[ceph-users] Throttle pool pg_num/pgp_num increase impact

kostikas@xxxxxxxxx (Konstantinos Tompoulidis) · Thu, 31 Jul 2014 10:55:08 +0000 (UTC)

Hi all,

We have been working closely with Kostis on this and we have some results we 
thought we should share.

Increasing the PGs was mandatory for us since we have been noticing 
fragmantation* issues on many OSDs. Also, we were below the recommended 
number for our main pool for quite some time (we ~tripled the number of OSDs 
- at the moment ~140).

*fragmantation= Many OSDs had uneven usage (not all objects have the same 
size).
Increasing the PG number we got better dispersion.

Increasing the PG/PGP number simply causes a recovery operation since the 
objects need to be redistributed. The recovery operation "honors" the 
recover-max-active and max-backfills settings which was our main concern.

Since this is(was) the case, we decided to start by adding a few PGs(~20). 
The impact was trivial. At our last increase we went with increments of 512. 
This number caused a degradation of ~5%. Setting recovery/backfills=1 we get 
a full recovery in ~6hours. This is acceptable for us for now.

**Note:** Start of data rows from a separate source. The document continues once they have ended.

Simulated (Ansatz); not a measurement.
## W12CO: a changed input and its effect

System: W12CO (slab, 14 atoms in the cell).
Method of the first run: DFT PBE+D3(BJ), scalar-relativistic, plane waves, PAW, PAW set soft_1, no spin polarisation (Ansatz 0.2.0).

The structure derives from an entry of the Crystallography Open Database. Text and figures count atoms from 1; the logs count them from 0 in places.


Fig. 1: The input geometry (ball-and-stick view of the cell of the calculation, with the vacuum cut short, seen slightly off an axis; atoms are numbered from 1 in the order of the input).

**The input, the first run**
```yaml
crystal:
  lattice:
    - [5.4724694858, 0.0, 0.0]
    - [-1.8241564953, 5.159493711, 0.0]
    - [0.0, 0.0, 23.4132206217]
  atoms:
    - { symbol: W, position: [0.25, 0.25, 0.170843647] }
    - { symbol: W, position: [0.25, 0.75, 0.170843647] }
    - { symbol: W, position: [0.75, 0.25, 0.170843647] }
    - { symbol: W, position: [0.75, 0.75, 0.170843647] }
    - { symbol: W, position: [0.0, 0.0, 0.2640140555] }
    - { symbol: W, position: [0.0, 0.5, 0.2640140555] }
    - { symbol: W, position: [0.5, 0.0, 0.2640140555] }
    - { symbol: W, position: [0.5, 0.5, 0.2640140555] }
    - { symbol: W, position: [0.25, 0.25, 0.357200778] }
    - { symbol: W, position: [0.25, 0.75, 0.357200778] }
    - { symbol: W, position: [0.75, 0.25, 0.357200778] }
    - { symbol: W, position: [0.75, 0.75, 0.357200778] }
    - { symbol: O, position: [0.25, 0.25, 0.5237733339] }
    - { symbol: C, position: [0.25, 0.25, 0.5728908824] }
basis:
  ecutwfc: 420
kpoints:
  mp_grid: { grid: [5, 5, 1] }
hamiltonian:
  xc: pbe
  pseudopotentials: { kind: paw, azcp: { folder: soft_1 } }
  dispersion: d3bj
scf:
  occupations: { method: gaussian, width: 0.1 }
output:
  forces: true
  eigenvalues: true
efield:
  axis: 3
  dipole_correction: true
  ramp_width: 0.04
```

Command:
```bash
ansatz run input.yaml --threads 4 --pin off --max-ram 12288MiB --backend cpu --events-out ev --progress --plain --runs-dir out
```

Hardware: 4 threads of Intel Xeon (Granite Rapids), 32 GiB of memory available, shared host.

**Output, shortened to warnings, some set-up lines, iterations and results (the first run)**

* We started at 1800 PGs at our main pool (this is the pool that holds the 
majority of data). The degradation ratio is of course proportional to the 
PG_increase_number and the amount of data (at the moment we have reached 
6120 PGs - our goal for now is 8192).

Regarding the issue of SSDs, we have noticed the same journal latency using 
15k SAS and standard SSDs (unfortunately on different controllers - 1 
journal per device). What we would like is to have multiple journals on the 
same disk (SSDs are expensive and the journal size needed is relatively 
small). If you have some insight on this, please let us know.